Auresol
Auresol

Reputation: 25

Preserve all groups generate by first $group when using the second $group in MongoDB aggregation

I have one collection that the structure of the record look like this,

{
  _id: ObjectId('66a544dc3a8dff9aaaf65343'),
  user_type: "USER",
  status: CREATE
}

The explanation of each field:

I want to run the aggregate to get this output

{
  {
    _id: "ALL",
    stat: {
      "CREATE" : 2,
      "ACTIVE" : 5,
      "DELETE" : 4
    }
    "total": 11
  {
    _id: "USER",
    stat: {
      "CREATE" : 1,
      "ACTIVE" : 2,
      "DELETE" : 0
    },
    "total": 3
  },
  {
    _id: "ADMIN",
    stat: {
      "CREATE" : 0,
      "ACTIVE" : 3,
      "DELETE" : 0
    },
    "total": 3
  },
  {
    _id: "DEV",
    stat: {
      "CREATE" : 1,
      "ACTIVE" : 0,
      "DELETE" : 4
    },
    "total": 5
  }
}

I want to count each occurrence of status for all user_type, compute total number of all status, and create a TOTAL document to count the entire collection

I can easily generate all documents except _id: "ALL" document easily using $group with $project. The aggregate command look like this,

db.getCollection('accounts').aggregate(
  [
    {
      $group: {
        _id: '$user_type',
        CREATE: {
          $sum: {
            $cond: [
              {
                $eq: ['$$ROOT.status', 'CREATE']
              },
              1,
              0
            ]
          }
        },
        ACTIVE: {
          $sum: {
            $cond: [
              {
                $eq: ['$$ROOT.status', 'ACTIVE']
              },
              1,
              0
            ]
          }
        },
        DELETE: {
          $sum: {
            $cond: [
              {
                $eq: ['$$ROOT.status', 'DELETE']
              },
              1,
              0
            ]
          }
        },
      }
    },
    {
      $project: {
        stat: {
          CREATE: '$CREATE',
          ACTIVE: '$ACTIVE',
          DELETE: '$DELETE',
        },
        total: {
          $sum: [
            '$CREATE',
            '$ACTIVE',
            '$DELETE',
          ]
        }
      }
    }
  ],
); 

The problem is the second $group command with _id: null

The problem arise when I want to generate another document. I can put another $group command (using _id: null), but it will delete all others record (the only thing left will be the record which _id: null)
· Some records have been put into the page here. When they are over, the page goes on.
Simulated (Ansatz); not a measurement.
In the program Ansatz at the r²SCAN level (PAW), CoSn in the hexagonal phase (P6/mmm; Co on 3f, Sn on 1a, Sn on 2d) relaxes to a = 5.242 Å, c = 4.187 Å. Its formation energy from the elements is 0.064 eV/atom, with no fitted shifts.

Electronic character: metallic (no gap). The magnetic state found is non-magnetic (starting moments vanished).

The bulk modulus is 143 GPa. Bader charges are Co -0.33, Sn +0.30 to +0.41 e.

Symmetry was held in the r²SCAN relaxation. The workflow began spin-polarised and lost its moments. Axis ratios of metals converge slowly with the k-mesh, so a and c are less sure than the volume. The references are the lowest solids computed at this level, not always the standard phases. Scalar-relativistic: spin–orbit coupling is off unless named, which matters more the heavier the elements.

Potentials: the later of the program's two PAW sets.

Is there a way to preserve the previous records in pipeline? or is there an alternative solution which is better that this? any comment is welcome.

Thank you very much!

Upvotes: 1

Views: 53

Answers (3)

Shubham
Shubham

Reputation: 1426

If you are using mongodb 6 or greater then following code will work as well

db.getCollection("accounts").aggregate([{
    
    $group:{
        _id:{user_type:"$user_type",status:"$status"},
        count:{$sum:1}
    }
    
},{
    $group:{
        _id:"$_id.user_type",
        total:{$sum:"$count"},
        status:{$push:{k:"$_id.status",v:"$count"}}
    }
},{
    
    $facet:{
        "all":[{
            $group:{
                _id:"ALL",
                total:{$sum:"$total"},
                stat:{
                    $push:"$status"
                }
                
            }
        },{
            $addFields:{
                stat:{
                    $function:{
                        body:`function(stat){var obj = {};for(let s of stat)for(let o of s)obj[o.k]= +(obj[o.k] ? obj[o.k] : 0) + +o?.v ;return obj}`,
                        args:["$stat"],
                        lang:"js"
                    }
                }
            }
        }],
        "others":[{
            $addFields:{
                stat:{$arrayToObject:"$status"}
            }
        }]
    }
    
},{
    $replaceRoot:{
        newRoot:{result:{$concatArrays:["$all","$others"]}}
    }
}])

Pros:- You can add new status without any hard coding. There is no need to do same group repeatedly as you can utilise previous information.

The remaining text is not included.